(urth) "V.R.T." - April 24

Ori Kowarsky orikowarsky at gmail.com
Thu Jul 27 15:06:04 PDT 2006


On 7/27/06, Daniel D Jones <ddjones at riddlemaster.org> wrote:

> I think, if one considers the entire book and not just V.R.T, that there is a
> great deal of evidence that the abos did exist and were actual shape
> changers.

But only through the accretion of highly suspect circumstantial
evidence.  There is no direct observation of any of this stuff.

If we use Number 5's family as a "control" against which to measure
Marsch and his interviewees, we find that disinterested citizens of
the Sisterworlds are either mystified or completely confused as to who
the abos are/were or what happened to them.

> > Please remember as well that Wolfe tries not to play fast and loose
> > with the basic laws of physics.
>
> Really?  I guess I've been out of school too long.  I had no idea that time
> travel and certain peculiar types of black holes and white fountains and
> resurrections and all sorts of other things were now established as part of
> the basic laws of physics. :-)

I suppose I should have said that, as an engineer, he tries to keep
his sci-fi logically consistent.


> > How long would the supposed abo
> > "worms" have to be to contain the same amount of mass as the grown
> > humans they allegedly become?
>
> Is it necessary that they immediately take on the aspect of humans?
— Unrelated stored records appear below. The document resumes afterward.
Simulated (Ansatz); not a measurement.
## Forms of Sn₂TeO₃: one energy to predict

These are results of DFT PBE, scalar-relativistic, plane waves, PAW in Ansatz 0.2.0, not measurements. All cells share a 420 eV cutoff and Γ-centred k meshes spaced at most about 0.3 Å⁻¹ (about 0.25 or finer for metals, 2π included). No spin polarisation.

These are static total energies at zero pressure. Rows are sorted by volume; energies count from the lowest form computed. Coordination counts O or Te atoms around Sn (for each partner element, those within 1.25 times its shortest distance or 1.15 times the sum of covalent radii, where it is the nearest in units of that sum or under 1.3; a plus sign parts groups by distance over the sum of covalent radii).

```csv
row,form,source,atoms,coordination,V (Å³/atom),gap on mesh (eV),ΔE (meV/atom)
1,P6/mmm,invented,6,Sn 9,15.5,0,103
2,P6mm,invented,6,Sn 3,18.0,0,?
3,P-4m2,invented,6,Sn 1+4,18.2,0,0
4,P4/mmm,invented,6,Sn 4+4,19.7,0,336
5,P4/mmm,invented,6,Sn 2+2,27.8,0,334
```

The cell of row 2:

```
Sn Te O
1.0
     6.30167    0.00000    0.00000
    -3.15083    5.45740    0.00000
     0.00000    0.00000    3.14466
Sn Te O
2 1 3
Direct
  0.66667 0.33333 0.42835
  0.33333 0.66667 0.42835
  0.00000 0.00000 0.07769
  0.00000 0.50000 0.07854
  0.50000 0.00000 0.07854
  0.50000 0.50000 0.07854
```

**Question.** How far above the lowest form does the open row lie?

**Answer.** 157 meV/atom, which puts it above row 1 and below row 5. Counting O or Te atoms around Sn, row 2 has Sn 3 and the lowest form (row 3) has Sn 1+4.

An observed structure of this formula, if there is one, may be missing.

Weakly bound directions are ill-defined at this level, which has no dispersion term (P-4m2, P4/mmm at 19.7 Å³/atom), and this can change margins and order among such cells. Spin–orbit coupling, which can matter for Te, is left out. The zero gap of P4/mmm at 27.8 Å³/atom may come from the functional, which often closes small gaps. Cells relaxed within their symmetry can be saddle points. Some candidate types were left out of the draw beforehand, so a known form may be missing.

So you're saying they evolved up the species ladder from annelid to
humn in one generation?  In "A Story" the Shadow Child describes a
phantasmagoria of rapid metamophoses that seem to have more to do with
an acid trip (or chewing on an alien plant) than what the abos are
otherwise described as being capable of.

>
> > It, again, seems more reasonable to assume that this is a weird
> > bigoted meme that has developed, either to dehumanize the abos for
> > political, economic and legal reasons, or else to justify some kind of
> > human-vs.-human massacre at the ford at Running Blood.
>
> It seems to me much more reasonable, if that's your criteria, to assume that
> there were in fact abos who simulated human beings.

How so?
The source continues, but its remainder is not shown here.